And now for a corny joke: deafness is amazing.
Allow me to explain.
Words are cowards. When someone speaks to me, their words wiggle behind a maze. I must work my way through the maze before I get the words to show themselves to me. Mazes, like words, are deeply affected by their owners. Each person presents me with a different maze. For folks I’m long acquainted with, the maze is deftly navigated. For strangers, the maze slows me down some. For the thickly accented or the softly spoken, the maze slows me down much. But most frustrating of all is when I find Father Time is in cahoots with words from a well-known person.
Kith, kin, and acquaintances all have their own way with words. The words of some stand tall behind walls small. The mazes in front of such words present me with but little trouble. The words of my mom stand behind such a maze. Then there are the words of those who I know so well that the words could very well be mine. These words are behind walls of glass and under a light that’s bright. As a result, those walls that I can’t readily see through throw shadows that lead me to the right path. Pam’s words are behind such a wall. A third species of words are those that constantly shuck and jive. They run through the maze ahead of me in a crouch. They quickly dart ahead of the next turn, almost leading me on. While I do fall behind from time to time, the chase is a longstanding one and I can usually keep up with the gist if not the entire sentence. My oldest friend J’s words lead me on like this. While these words are a little tougher to catch, the challenge pales in comparison to strangers’ words.

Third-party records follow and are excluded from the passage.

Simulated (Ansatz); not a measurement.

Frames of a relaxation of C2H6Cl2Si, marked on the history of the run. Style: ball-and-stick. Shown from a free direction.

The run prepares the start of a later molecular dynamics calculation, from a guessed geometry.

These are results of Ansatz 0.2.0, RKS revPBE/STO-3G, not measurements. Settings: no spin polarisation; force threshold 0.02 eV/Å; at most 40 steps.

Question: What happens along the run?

I’ve seen many a maze since I started work in a public library. From mazes with sharp corners to those with round ones, from mazes with tall walls to those with small ones, from mazes with red carpet floors to those with rock-studded dirt trails, and many, many more. When a person first starts speaking to me, I hold my breath and wait for the maze to reveal itself to me. Their mouths move and I see their words take up shelter behind the maze as the details sharpen. Sometimes I have nary a problem navigating through. Other times, I need them to inject some HGH into the words by repeating them and thus making them loom larger behind the exit. Then there are those times that I get hopelessly lost in the dark corners of the maze. While this happens most often on the phone, there I times I need to call the co-worker Calvary to give me a ride through the maze. Accented and soft-spoken words have the most nefarious mazes.
The words of people with accents, foreign or domestic, sit hunched over behind the end of their mazes twirling their little handlebar mustaches like a good little villain. The walls of such mazes are dotted with strobe lights and capped with walls that curve up over me. Some passageways move, too. The unfamiliar pronunciation distracts me from finding my way. Even when I do stumble across the finish line, the script those words appear in is strange thus rendering familiar words indecipherable. But at least I have my senses to help me. With those followers of The Hushed Tone, I’m afforded no such opportunity.
The words of such acolytes throw a hyperbaric chamber maze in front of me. The maze is the color of the back side of my eyelids. There is no breeze with which I can cheat. Nor is there any scent I can follow like an ersatz bloodhound. These mazes I cannot hope to navigate without the help of the words at their end. I need some of that old HGH from the words’ owners or a flashlight from a friend. The frustration I feel stuck inside these mazes is like no other. Close, though, is when that trickster, Father Time, enters the fray.
I’ve been navigating these mazes since I failed my first hearing test at the tender age of five. Though they are far from easy to travel, I’ve at least become accustomed to looking for the clues the words reveal with the walls. So when these walls started to change, I was flummoxed. Mazes that were familiar suddenly weren’t. A coworker’s tricky labyrinth was suddenly harder than an accented lad’s one. Casting about for clues, my eyes lighted upon the laughing face of Father Time.
My deafness has been steady for years. But I know that Father Time will continue to carry off pieces of my hearing. It seems he may have started this thieving. I’m being forced to relearn mazes I could once run through speedily. I’m finding the words of more strangers hopping in line behind the followers of The Hushed Tone. Father Time may be taking my hearing but there’s one thing he’ll never be able to take; my hope.
I still hold out hope that I’ll be able to reacclimate to these new mazes of my those I know. I’ve done it for decades, so there’s no reason to think I can’t continue to do so. As for those people whose words are soft or accented, well, I have a secret weapon: bionic ears. While my current set will not be good forever, I can always replace them. Whether the trouble is my current set has just worn out or I need a more powerful set, when I get to that point, I will convince new followers of The Hushed Tone to renounce their new beliefs and force them into the ranks of plain old strangers. The mazes of whom I’ll be able to learn.